Landlord Can't Prove Apartment Became Deregulated After 1993 Fire
LVT Number: #27542
Landlord asked the DHCR to determine whether tenant’s apartment was rent stabilized, arguing that the apartment should be exempt. Landlord claimed that: (1) the apartment was vacant from 1993 to 2003 following a fire; (2) the apartment was substantially rehabilitated at a cost of $32,000 in 2003; (3) the building was uninsured at the time of the fire; (4) therefore no insurance proceeds were obtained or used to fix the apartment; and (5) the apartment was first rented after the fire in 2004. In March 2004, landlord gave new tenant a deregulated two-year lease at a monthly rent of $2,000 with a preferential rent of $800. Tenant responded that landlord fraudulently deregulated the apartment. The DRA ruled against landlord, finding that the building was rent stabilized and that there was no high-rent vacancy deregulation of tenant’s apartment.
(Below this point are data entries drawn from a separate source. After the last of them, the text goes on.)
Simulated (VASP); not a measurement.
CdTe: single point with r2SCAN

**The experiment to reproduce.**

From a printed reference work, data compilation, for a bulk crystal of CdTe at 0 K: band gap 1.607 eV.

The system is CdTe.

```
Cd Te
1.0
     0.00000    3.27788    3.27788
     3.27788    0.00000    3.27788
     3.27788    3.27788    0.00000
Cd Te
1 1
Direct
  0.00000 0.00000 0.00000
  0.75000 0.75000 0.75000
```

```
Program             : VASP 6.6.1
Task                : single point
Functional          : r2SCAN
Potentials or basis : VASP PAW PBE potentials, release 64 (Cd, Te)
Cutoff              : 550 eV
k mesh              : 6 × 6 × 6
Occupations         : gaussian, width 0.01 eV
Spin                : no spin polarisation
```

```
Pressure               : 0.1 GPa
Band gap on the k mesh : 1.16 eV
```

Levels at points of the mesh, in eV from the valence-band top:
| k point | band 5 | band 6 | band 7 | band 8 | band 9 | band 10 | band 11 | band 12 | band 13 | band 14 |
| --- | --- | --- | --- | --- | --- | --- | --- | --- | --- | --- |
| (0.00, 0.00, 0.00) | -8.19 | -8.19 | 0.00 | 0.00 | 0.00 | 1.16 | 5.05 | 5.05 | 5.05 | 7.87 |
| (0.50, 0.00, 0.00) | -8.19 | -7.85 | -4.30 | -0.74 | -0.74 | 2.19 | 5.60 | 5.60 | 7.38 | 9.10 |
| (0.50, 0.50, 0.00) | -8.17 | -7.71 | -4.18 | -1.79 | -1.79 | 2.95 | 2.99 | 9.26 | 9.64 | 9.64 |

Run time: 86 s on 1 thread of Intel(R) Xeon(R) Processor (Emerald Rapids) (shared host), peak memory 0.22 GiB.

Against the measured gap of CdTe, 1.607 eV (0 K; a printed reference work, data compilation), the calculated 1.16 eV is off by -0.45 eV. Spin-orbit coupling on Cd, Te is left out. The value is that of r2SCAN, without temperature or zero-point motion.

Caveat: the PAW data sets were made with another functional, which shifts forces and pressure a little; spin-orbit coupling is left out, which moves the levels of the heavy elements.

Landlord appealed and lost. While it was the DHCR’s long-standing policy that the cost of individual apartment improvements (IAIs) made to an apartment based on fire damage can’t be passed on to tenants, that policy applied where insurance proceeds were used to pay for the IAIs. But there was proof in HPD complaints filed in 1996 and 2016 that a tenant was living in the apartment after the fire. The DHCR annual rent registrations for 2003-2006 showed the legal rent as $800-$850. The 2009 registration listed the legal rent as $1,200, and the 2009 registration listed the apartment as exempt at a legal rent of $2,000 with expired J-51 benefits. The current legal rent for the apartment would be determined in a pending rent overcharge complaint filed by tenant.
McDavid: DHCR Adm. Rev. Docket No. EU210015RO (1/13/17) [4-pg. doc.]